Pushy waiters deter diners from leaving tips

By Melodie Michel contact

- Last updated on GMT

Over-attentive waiting staff deter diners from leaving tips
Over-attentive waiting staff deter diners from leaving tips

Related tags: Customer service, Social media, Restaurant, Customer

Over-attentive waiting staff has been named as the most irritating practice in British restaurants in a survey commissioned by restaurant critic Barry Verber.

Nearly half (49 per cent) of the 894 diners surveyed said that servers topping up already full glasses of wine, take away plates while they are still chewing or repeatedly interrupting to ask if everything is okay deterred them from leaving a tip.

However, ‘uncaring’ waiters were also named as an annoyance for a third of diners, while an untidy appearance, coughing while serving and body odour were unpleasant to a minority of respondents.

In-house reaction

In 95 per cent of cases, guests who have had a bad experience because of customer service or other diners don’t leave a tip, and 41 per cent of them post a message on Twitter or Facebook while still in the restaurant.

A third of respondents said they shared their experience on social media or left a negative review on TripAdvisor after getting home, and none of them would return to the venue.

Balanced customer service

“The research reveals that while it’s important for waiters not to neglect customers, being too eager to please can prove even more annoying.

“Dining out should be a time to relax and enjoy good food with pleasant company, so it’s not surprising that having a meal constantly interrupted leaves a bad taste in many diners’ mouths.

“Restaurant owners who want to stay in business would be wise to make sure their customer service is as appealing as their menu, as it’s clear from the study that Brits don’t give second chances,” said Verber.

‘Great restaurants’

According to the diners surveyed, a good restaurant has attentive, professional and friendly staff with extensive product and menu knowledge.

In these ‘great restaurant’, all respondents had left a 10 per cent tip and thanked the staff personally.

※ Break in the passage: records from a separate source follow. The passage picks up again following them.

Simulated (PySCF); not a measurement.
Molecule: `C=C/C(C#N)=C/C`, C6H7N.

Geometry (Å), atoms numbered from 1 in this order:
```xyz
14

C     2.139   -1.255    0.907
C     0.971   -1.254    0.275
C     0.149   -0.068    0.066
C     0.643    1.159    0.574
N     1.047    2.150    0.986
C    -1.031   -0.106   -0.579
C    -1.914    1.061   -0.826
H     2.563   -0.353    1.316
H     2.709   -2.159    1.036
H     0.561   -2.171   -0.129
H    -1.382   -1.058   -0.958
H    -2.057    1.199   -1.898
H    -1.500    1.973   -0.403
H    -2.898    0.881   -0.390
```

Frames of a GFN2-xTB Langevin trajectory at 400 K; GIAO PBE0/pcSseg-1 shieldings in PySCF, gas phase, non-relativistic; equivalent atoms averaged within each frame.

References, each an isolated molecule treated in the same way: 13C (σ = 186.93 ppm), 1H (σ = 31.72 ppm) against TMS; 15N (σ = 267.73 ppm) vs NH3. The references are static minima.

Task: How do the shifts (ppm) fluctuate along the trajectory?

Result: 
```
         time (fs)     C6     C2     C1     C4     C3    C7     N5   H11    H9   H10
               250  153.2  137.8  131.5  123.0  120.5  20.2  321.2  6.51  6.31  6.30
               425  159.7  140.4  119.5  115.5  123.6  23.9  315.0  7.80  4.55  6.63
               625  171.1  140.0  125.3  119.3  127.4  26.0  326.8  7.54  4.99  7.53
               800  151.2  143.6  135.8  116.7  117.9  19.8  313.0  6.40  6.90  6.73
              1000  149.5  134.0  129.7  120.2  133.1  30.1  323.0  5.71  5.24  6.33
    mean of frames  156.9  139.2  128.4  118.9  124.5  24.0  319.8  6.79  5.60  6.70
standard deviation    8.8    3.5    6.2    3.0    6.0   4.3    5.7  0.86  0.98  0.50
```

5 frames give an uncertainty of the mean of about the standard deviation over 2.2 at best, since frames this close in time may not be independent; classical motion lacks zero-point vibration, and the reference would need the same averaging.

Almost a quarter (23 per cent) wrote a positive review on Tripadvisor, 31 per cent shared their experience on a social media network, 88 per cent vowed to return, and all recommended the venue to family and friends.

Verber added: “The rise of social media has changed the face of dining out forever as it’s now much easier to read about diners’ experiences, good and bad.

“Restaurants need to fully consider the impact of negative reviews in a social context as personal recommendation and word-of-mouth are key to driving new business.”